We had a wonderful weekend with friends. The weather was pretty perfect especially out on our new patio and firepit!
Our patio was one of those projects that wouldn't seem to end. We bought the pavers when they were on sale about 2-3 months ago. We finally started digging about a month ago, and we finished last weekend.
Because it sucked. Dear lordy. For someone that hates to measure, it was the fifth circle of hell. First of all, digging up the grass was fast with a tractor but getting it to anything that resembled an even surface was work. Then you have to try to keep it level as you add in the different layers. Ha. That's funny. With two children that saw it as either a sand box or a starter hillbilly pool (depending on the day) we gave up on that myth early on.
My husband decided to take a nap at this point. I kept forging ahead. I decided to lay the paver edging while he slept. I got all the different tools I thought I needed to lay the patio. I worked on laying a perfect 12 by 12 square for about 3 hours.
Husband comes back out refreshed, and the first thing he says is "uh. That's not square" I step back and look from a different angle. Yes. It's not square. At all. Commence the string of expletives that would make a sailor blush.
At that moment we made a decision. How much did we value a level professional looking patio? We decided we valued our sanity, children's lives and marriage much more and just started laying bricks. We tried to keep them level as we moved along, but it isn't perfect. Which is really a metaphor of our life with two young children.
Of course, it couldn't be that easy. Remember those free bricks we got? The ones we just were sure were the same size as the bricks we bought? The free bricks that were the only reason we decided to proceed on this aggregating quest?
Nope. Not the same size. Just a hair wider and longer. Shoot. Me. Now.
So we stared at the patio in the 90+ degree 450% humidity weather. Our brains were a burnt out melted mush. The Craiglist threat became a viable solution. Finally I realized we could just do a border with the free bricks, and we survived. Since we couldn't use the free bricks, we were 92 bricks short. We just made our tri-daily trip to Lowes and got it covered.

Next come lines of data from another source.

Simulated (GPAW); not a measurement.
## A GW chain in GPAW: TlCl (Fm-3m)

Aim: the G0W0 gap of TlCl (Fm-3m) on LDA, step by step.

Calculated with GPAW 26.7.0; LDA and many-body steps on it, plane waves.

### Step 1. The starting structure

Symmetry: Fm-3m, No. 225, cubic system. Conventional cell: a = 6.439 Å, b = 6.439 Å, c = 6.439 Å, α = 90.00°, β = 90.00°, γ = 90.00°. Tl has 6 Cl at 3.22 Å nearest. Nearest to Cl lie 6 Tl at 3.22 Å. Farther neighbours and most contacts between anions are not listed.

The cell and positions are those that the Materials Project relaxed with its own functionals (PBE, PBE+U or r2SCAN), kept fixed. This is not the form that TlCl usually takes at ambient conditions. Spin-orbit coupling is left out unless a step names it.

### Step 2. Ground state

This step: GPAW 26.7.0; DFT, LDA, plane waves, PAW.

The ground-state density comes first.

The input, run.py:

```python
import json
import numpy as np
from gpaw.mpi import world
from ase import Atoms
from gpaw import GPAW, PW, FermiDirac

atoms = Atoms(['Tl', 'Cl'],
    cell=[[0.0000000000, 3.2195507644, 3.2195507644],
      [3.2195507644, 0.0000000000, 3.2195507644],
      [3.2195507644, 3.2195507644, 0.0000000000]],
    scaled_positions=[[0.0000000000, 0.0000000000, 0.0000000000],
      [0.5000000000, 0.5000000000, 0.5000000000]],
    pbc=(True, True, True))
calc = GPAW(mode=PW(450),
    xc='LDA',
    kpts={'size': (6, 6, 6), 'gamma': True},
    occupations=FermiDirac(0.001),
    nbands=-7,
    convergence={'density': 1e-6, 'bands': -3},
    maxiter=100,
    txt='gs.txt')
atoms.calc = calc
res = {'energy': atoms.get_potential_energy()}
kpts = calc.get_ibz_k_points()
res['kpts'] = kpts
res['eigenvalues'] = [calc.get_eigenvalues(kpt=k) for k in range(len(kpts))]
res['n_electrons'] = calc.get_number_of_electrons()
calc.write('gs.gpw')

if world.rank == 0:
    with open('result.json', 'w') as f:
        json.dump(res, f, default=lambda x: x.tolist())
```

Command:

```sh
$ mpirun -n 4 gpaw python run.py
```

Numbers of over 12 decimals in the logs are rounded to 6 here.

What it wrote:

The kids were creating some sort of building with sand, bricks and wood.
Then comes putting sand in the crevices. Easy right? Get the polymorphic sand they said. It will be easier they said. ("They" are the online tutorials I read and mostly ignored during this process)
Well once I read the side of the bucket I realized the sand wasn't going to be all that easy. Apparently you can stain the brick if there is any sand left on the surface. (Specifically, red colored brick had a higher likelihood of staining) They recommend using a paint brush to sweep into each crack. That sounds like a ton of fun. We tried with the broom first. It became very clear that we didn't have enough sand. Awesome. Another trip to the store. (Face Palm)
Also, with polymorphic sand, you're racing the clock because you need to finish and let it dry 24 hours before it rains. We checked the weather report. No rain for days. We are good to start. Next day I go back to do the second bucket. Weather report now says it's going to rain for three days starting tomorrow evening. Well that's great. I've got to get the sand down immediately.
After doing a bit more reading on the Young House Love blog, I found I could have used less sand and had an easier life if I wouldn't have just poured the sand right on the pavers the first time around (which was what the directions on the bucket said because they are capitalist pricks that want me to buy extra sand ;) ). The Young House Love blog suggested putting the sand in a ziplock bag, cut a corner and poured it in the cracks directly ala frosting bag style. That worked way way better. I even sat there and cleared every brick with a paint brush. 6 hours of paint brushing and filling cracks later, the sand was done. I wet it down and did an "anti-rain" dance
I woke up in the morning feeling rested. My bed was nice and cool, there was a nice breeze coming in, and I heard the gentle sound of rain drops on the roof. Yeah. Apparently weathermen are right on par with the accuracy of palm readers. (Bright side: I have a long life line and should have four kids)
Would I do the project again? Sure. I would totally hire someone to do the project again. Ha!